Electricity production from wind farms soared 45 percent last year and now powers about 4.5 million U.S. homes without emitting any greenhouse gases that contribute to global warming. But industry representatives say further growth is threatened because a tax credit they rely on expires in December.
"We're at a situation today when projects for 2009 are being put on hold," said Greg Wetstone of the American Wind Energy Association. "Here's something we can do right now that can have huge payoffs ... to promote major greenhouse gas reductions."
With the help of the production tax credit, electricity generated from wind increased from 2,600 megawatts in 2000 to 16,800 megawatts in 2007. Wind powered an additional 500,000 U.S. homes annually during this period, and windmills spin in 35 states.
Supporters say the current tax credit of 2.1 cents per kilowatt-hour makes electricity generation from wind, solar and other renewable sources cost-competitive with natural gas, coal and nuclear power. Wind generation continues to be the fastest growing sector of green power.

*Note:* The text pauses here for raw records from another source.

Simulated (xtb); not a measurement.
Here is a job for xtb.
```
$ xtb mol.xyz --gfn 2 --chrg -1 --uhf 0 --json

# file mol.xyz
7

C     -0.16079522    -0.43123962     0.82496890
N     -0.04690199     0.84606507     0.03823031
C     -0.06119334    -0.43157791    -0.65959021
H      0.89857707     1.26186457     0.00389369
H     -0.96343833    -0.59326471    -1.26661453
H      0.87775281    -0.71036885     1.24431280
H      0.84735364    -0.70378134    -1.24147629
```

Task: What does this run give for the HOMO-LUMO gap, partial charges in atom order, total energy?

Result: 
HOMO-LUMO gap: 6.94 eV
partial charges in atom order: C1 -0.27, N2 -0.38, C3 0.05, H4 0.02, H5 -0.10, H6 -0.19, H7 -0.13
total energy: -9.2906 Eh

But large wind farms cost tens of millions to build and take years to plan and develop. Companies need assurance on the tax credit now to secure financing to buy equipment and negotiate prices they charge for their electricity, Wetstone said.
Wind power enjoys widespread support. Even the National Mining Association, which represents coal companies that provide about half the nation's electricity, doesn't oppose the tax credits, spokesman Luke Popovich said.
But Congress struggles to fund a one-year extension that will cost $3.5 billion to pay wind generators the credit for 10 years. The House passed the extension in May, but the Senate has failed three times to approve it this year.
"Now it's time to take quick action and extend the credit because investors need certainty about tax policy before putting additional money into wind energy," Sen. Chuck Grassley, R-Iowa, said last month after the House vote.
On Tuesday, the Senate failed again to approve wind power's tax credit that was contained in a larger package of tax provisions.
"The general agreement among everyone is: 'Look, Congress is not going to let these things expire,' " said Bill Wicker, spokesman for the Senate Energy and Natural Resources Committee. "Unfortunately, there aren't a lot of extra dollars laying around."
The most recent proposal would extend the wind tax credit for only an additional year, not the long-term incentive that wind proponents say is needed to grow dramatically.
Windmills could provide up to 20 percent of U.S. electricity demand by 2030, up from 1 percent today, according to an Energy Department report released in May. The renewable power source could grow rapidly without major technology breakthroughs and could support nearly 500,000 jobs by 2030, the report said.
But failure to pass long-term tax credits slowed the wind business in the past, said Vic Abate, vice president of renewable at GE Energy, the largest U.S. manufacturer of wind turbines. When the tax credit lapsed in 2002 and 2004, few U.S. wind power projects were added, he said.
"This isn't about what could happen - that's pretty clear," Abate said. "If the (tax credit) doesn't happen, this equipment will go to other parts of world."
GE has six wind turbine plants across the globe, including facilities in Pensacola, Fla., and Greenville, S.C. With uninterrupted growth, the U.S. could overtake Germany next year to become the leader in wind power production, Abate said. More than 6 percent of Germany's electricity comes from wind.
But many countries support renewable energy, and manufacturers will build plants in the regions most friendly to wind power, he said. Transportation costs are enormous for turbines with blades as long as football fields, he said.
"Everybody is looking for an alternative to traditional fuels," Abate said. "(Wind power) is really on the cusp of becoming a tremendous growth engine and we could see it growing for a decade plus."